Supreme Court Says Aereo’s Live TV-Streaming Is Illegal

The U.S. Supreme Court issued an opinion Wednesday ruling Aereo, Inc.’s TV-streaming services illegal.

Aereo captures TV signals sent by broadcasters over public airwaves, then streams the live TV to a tiny antenna for storage. Aereo users can watch their favorite shows from their computers or mobile devices via the Internet whenever they want by accessing their Aereo antenna.

The American Broadcasting Companies, Inc. protested Aereo’s tech-savvy, saying Aereo is stealing signals. Cable companies also capture TV signals, but they pay ABC a fee.

During the oral arguments in April, Solicitor General Paul Clement described Aereo as backhandedly using technology to break the law.

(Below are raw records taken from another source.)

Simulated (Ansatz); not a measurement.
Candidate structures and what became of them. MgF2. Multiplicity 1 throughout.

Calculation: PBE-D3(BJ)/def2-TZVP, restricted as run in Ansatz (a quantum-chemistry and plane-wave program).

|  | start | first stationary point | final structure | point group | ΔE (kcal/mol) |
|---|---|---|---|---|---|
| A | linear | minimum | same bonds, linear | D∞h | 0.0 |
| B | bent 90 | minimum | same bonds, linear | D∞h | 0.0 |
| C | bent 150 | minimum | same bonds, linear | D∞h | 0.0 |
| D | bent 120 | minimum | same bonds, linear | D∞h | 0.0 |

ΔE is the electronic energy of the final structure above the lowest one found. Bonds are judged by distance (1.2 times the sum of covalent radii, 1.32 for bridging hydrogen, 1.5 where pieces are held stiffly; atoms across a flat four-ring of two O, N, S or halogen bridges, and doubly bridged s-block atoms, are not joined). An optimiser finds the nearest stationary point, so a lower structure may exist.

“Aereo’s business model is to enable thousands of paying customers to watch live TV online,” Clement said.

On the other hand, Aereo argued that they are only making shows more conveniently available to the average TV-watcher. After all, the signals are already “available” because they’re sent over public airwaves.

In the Supreme Court’s opinion, Justice Stephen Breyer said, “These behind-the-scenes technological advances do not distinguish Aereo’s system from cable systems, which do perform publicly.”

That means Aereo is no different from a cable company, and therefore must pay ABC a fee if they want to keep streaming live television.

“Aereo is not merely an equipment provider,” Breyer said. “Aereo sells a service that allows subscribers to watch television programs, many of which are copyrighted, virtually as they are being broadcast.”

While the broadcasters have gotten their way, some sources claim the decision is not as wonderful as it seems. The musicFIRST Coalition Executive Director Ted Kalo believes the ABC v. Aereo decision is actually very bad for the National Association of Broadcasters.

“In their radio business, NAB members commit the exact sin that they condemn in Aereo – they use music as the foundation of their programming, yet refuse to pay the artists and labels who created the music a cent,” Kalo said in a statement.

“NAB members twist the copyright laws to deny creators fair pay just as Aereo did, only on a vastly greater scale. As momentum builds in Congress to close the AM/FM performance loophole once and for all, NAB and its members may find their win over Aereo read back to them as Exhibit A in the case for fair pay for all creators across the board.”

Mair Strategies President Liz Mair also pointed out that the Supreme Court’s decision could have serious implications for radio broadcasters.

“While on the face of it, the decision is great for broadcasters, it’s actually terrible news for them in this key respect: The decision makes clear that no one gets to profit from use of someone else’s creative property without paying fair market value for use of said property,” Mair wrote in an email to The Daily Caller.

“That, unfortunately for broadcasters, is exactly what they are doing when they refuse to pay artists and labels where they play their music on terrestrial radio.”

According to a Los Angeles Times interview with Aereo CEO Chet Kanojia, Aereo has no back-up plan for the loss.

“It may mean the end of our company,” Kanojia said before the oral arguments began in April.